Baghdad, Iraq – The man behind the killing and mutilation of two U.S. soldiers died after a clash with security forces, and authorities arrested three leaders of a group linked to al-Qaeda in Iraq, a senior Iraqi official said Tuesday.
However, the death and the arrests of three Omar Brigade leaders did little to slow the tit-for-tat killings between Sunni and Shiite militants. In the latest, a Sunni suicide bomber lured Shiite laborers into a van Tuesday and blew it up, killing 53 people.

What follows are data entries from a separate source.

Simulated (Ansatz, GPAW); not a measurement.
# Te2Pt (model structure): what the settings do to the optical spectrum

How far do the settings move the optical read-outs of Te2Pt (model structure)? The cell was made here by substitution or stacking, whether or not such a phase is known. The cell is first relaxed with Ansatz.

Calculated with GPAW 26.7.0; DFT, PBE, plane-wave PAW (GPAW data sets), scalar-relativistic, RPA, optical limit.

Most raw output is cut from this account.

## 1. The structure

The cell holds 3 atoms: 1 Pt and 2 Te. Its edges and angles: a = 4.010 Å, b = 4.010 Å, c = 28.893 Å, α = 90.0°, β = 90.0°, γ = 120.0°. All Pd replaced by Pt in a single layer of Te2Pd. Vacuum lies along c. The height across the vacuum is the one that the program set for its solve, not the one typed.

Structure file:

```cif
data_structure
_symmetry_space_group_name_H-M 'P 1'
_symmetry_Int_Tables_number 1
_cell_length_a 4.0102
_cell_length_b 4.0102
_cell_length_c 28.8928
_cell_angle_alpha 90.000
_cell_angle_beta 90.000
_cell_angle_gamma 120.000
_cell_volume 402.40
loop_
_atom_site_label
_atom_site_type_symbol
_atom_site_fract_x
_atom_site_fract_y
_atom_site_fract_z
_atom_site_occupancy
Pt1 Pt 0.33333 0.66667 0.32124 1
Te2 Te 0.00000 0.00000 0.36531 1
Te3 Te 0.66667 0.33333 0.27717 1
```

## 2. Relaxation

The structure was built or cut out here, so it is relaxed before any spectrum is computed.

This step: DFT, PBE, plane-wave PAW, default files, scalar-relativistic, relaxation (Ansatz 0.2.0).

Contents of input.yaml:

Meanwhile, a U.N. report said Tuesday that nearly 6,000 civilians were slain across Iraq in May and June, an increase in deaths that coincided with a surge in sectarian attacks.
In the first six months of the year, it said, 14,338 people had been killed.
National Security Adviser Mouwafak al-Rubaie said Diyar Ismail Mahmoud, a Jordanian also known as Abu al-Afghani, died from wounds suffered in a firefight with U.S.-backed Iraqi forces. He did not say when or where the clash occurred.
A U.S. military spokesman, Lt. Col. Barry Johnson, confirmed al-Rubaie’s statement but refused to elaborate on it.
The bodies of Pfc. Kristian Menchaca of Houston and Pfc. Thomas Tucker of Madras, Ore., of the 2nd Brigade, 101st Airborne Division, were found June 19 not far from a checkpoint on the Euphrates River south of Baghdad, where they were seized three days earlier.
A third soldier, David J. Babineau, 25, of Springfield, Mass., was found dead at the checkpoint.
The three were assigned to the 1st Battalion, 502nd Infantry Regiment – the same unit as five soldiers and one former Army private now facing charges in the alleged rape and murder of a teenage girl in Mahmudiyah last March.
The Mujahedeen Shura Council, an umbrella of extremist groups, claimed in an Internet statement that the three soldiers were killed last month in retaliation for the rape-murder. U.S. officials say they have no evidence to substantiate the claim.
The suicide attack Tuesday took place in Kufa, a Shiite city 100 miles south of Baghdad, where the attacker got men into his van on the promise of jobs, then detonated the vehicle on a bustling street. Local officials said at least 53 people were killed and 105 were wounded.
Police imposed a 24-hour driving ban in Kufa and its twin city Najaf to prevent further attacks.